Tuesday, April 16, 2024

Miguel Lafuente | El primer beso (The First Kiss) / 2023

kiss and run

by Douglas Messerli

 

Miguel Lafuente (screenwriter and director) El primer beso (The First Kiss) / 2023 [14 minutes]

 

Since 2010 Spanish director Miguel Lafuente has written and directed about 8 short films and, more recently, as begin a TV series. His films, which have grown increasingly in popularity, concern family and situations in which young gay men are often ostracized from it and bullied by outside forces as well. The most despairing of these may be his My Brother (2015), where both sons of a homophobic provincial family are gay, the younger having been virtually abused by his own parents to such a degree that he commits suicide, with the elder’s parents attempt to cover up. Yet in nearly all of these works, there is also a truly positive and hopeful element that, without precisely cheerleading, provides the LGBTQ community with true sympathy and hope.

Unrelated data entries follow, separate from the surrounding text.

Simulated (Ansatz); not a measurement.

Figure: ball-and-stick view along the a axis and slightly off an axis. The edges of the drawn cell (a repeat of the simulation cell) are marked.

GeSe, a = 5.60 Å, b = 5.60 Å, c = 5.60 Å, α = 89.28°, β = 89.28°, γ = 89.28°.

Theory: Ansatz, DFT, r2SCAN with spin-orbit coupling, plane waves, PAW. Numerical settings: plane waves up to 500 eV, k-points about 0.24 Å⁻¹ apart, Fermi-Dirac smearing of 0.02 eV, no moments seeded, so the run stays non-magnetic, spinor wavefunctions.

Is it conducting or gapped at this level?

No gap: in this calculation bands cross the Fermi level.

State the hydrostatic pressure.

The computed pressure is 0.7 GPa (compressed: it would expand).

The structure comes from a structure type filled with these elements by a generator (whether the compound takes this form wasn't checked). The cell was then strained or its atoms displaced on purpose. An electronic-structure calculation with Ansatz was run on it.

      Since 2012, moreover, Lafuente has served as the artistic director of the Madrid International LGBTI+ Film Festival, LesGaiCineMad.



      The most recent short film, The First Kiss has almost all the typical elements of a Lafuente film. A young teen, Andi (Julio Bohigas-Couto) has discovered he is gay, but is afraid to come out to his mother, who he perceives as quite conservative. His father, as he describes him later in the film, could not “give a shit.” But he has come out to his loving straight elder brother Raúl (Álvaro Lucas) who despite his macho teasing of his virgin brother, looks after him and provides him with the kind of fatherly love the younger boy seems to be missing.

       This 14-minute film begins with changing shirts several times, finally choosing one of his brother’s, admitting that he has his very first date. He and Raúl live in a boring suburban community, and he’s taking the train into Madrid to meet up with a on-line friend for the very first time, clearly exited as well as being a bit frightened, particularly when his brother insists it will probably end in his first kiss and forces a couple of condoms on him, “Just in case.”

 

     In the city, the shy provincial boy meets up with the gregarious Néstor (Aritz Itoiz), who takes his new friend to a gay bookstore, to several others of his favorite spots, and ends in one of Madrid’s most notable gathering spots in the Chueca district. Andi finds himself thrilled by the people and the surrounding action, skateboarders, street performers, couples kissing, café diners sipping on coffee nearby and the numerous other street activities that simply do not exist in his “dead” as he describes it, hometown.

       At the end of the day, the two boys discover themselves in a small park sitting on children’s swings, checking their text messages and promising to get together again soon. Finally, as Néstor readies to leave, he leans over to give Andi his famous “first kiss,” but at that very moment three

park hoodlums (Javier Amann, Jandro Cambello, and Samuel Díaz Sánchez) suddenly appear out of nowhere reading to bully and beat the two gay boys.


      Néstor goes on the run, with two of the boys running off after him, while the shocked and puzzled Andi remains, shoved, thrown to the concrete, and kicked by one boy who finally, losing interest in his passive victim, runs after his friends in their chase of Néstor.

      In the very next scene, Andi is back in his bedroom, desperately trying to contact his Madrid friend to find out if he’s survived the attack. He finds that Néstor is okay, after they chased him into the Metro; the boy apologizes for running off and leaving him behind. But all Andi can wonder, in his confused and dazed condition is if his new friend will want to meet up with him again after what has happened. And finally, the whole terror of the ordeal comes over him in as in a wave and he begins to cry, his brother holding him close to comfort him.

    This time when his mother enters, it is far more gently and understanding that her previous appearance in the film. She asks her son if he’s ready to go to the police, where they plan to report the attack. Clearly she now knows of Andi’s sexuality, has assimilated it, and, like Andi’s brother, is ready to help him through his difficult spots.

      One can only hope that someday, this boy can look back upon his first kiss and laugh, perceiving it as being something so momentous that it brought out bullies into the streets in an attempt to squelch the power of the young boys’ blossoming love. In the end, sometimes it is only through humor that gay men can face their lot in life.

 

Los Angeles, April 16, 2024

Reprinted from My Queer Cinema blog (April 2024).